Tengai Nintendo Switch Review by SwitchWatch
Developer: Zerodiv (originally Psikyo)
Release Date: March 29th 2018
Price as of Article: $7.99 USD, £6.99 GBP
Tengai, also known as Sengoku Blade, is a shooter sequel to Sengoku Aces which I reviewed not too long ago on the Nintendo Switch. And it’s no wonder the title is a little confusing since this second entry is quite different from the original, even switching the gameplay from vertical to horizontal.
The story of Tengai is almost as meagre as ever which is disappointing after coming straight from playing Sol Divide which did attempt at story telling in it’s small little way. It’s not as bad as, say the Strikers games, but it’s more in line with the original Samurai Aces. Between each stage you’ll have a short character utterance, before having a final cutscene when completing the game. I really liked the ending cutscenes the most as they were often humorous and well worth watching for all of the characters, even if they don’t really add any depth to the story.
As far as audio goes, Tengai is superb, especially when compared with the original. The soundtrack of that was okay but it was tame and I felt it lacked urgency. Tengai really has a special soundtrack since it takes the ancient Japan vibe from the theme of the game and ramps it up perfectly for a classic, tense arcade shooter. It’s even great by Psikyo’s general standards and there are some genuinely memorable tunes here. It mixes old fashioned Japanese instrumentation so well with a modern twist.

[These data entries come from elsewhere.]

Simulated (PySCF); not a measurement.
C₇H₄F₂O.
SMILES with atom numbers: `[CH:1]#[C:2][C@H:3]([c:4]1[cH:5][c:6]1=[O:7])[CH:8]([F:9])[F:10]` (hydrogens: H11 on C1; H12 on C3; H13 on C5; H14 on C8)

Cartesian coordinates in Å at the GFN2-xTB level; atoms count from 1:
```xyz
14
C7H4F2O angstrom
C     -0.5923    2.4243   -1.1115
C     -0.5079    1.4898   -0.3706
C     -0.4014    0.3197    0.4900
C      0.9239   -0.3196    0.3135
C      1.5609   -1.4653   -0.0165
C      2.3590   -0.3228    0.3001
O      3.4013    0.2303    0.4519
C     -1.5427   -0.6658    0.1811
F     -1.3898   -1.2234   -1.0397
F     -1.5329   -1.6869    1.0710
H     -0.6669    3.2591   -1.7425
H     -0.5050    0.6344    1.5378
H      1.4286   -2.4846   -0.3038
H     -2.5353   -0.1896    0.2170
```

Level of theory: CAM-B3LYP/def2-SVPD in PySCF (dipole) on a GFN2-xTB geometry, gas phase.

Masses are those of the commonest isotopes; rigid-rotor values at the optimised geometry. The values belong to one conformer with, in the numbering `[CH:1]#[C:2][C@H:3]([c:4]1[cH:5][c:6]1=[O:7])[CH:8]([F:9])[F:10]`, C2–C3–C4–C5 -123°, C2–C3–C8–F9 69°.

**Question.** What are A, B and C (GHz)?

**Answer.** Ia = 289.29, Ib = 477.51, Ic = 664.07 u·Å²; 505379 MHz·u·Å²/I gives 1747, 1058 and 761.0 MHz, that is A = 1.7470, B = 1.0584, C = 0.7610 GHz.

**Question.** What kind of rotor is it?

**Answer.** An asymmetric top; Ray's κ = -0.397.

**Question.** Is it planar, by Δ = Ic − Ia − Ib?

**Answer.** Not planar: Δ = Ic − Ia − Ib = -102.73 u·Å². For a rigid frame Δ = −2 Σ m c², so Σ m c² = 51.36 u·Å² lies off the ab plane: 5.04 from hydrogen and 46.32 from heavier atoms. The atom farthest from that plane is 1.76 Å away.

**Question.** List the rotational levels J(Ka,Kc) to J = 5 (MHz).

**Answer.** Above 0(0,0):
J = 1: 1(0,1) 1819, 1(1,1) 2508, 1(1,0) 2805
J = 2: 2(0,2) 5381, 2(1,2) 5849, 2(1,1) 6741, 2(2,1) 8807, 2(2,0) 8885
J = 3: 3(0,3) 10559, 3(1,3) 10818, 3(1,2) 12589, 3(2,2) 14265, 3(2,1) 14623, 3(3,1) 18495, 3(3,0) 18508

Visuals are fantastic as you’d expect from a sprite-based Psikyo shooter. You do have the standard sky-based scenery but there are plenty of nice visuals of an alternative feudal Japan. You’ll travel in caves, through towns, the forest, underwater; it’s a real rollercoaster ride of environments and each stage is made up of multiple areas as you transition from gorgeous scenery to gorgeous scenery. It’s not only the backgrounds though, the characters and enemies are all equally great looking and designed well. It’s genuinely one of Psikyo’s best looking games for sure.
The performance is perfect, I found no slowdown whatsoever in Tengai.
As stated in the intro, the game has switched from being a vertical shooter and into a horizontal one. Also gone are the cool ships and this time your character is flying through the air, superhero-style. There are five characters to choose from, which is always nice. There are some returning characters but also some new ones for you to enjoy and they are all very different which I highly appreciate in my shooters.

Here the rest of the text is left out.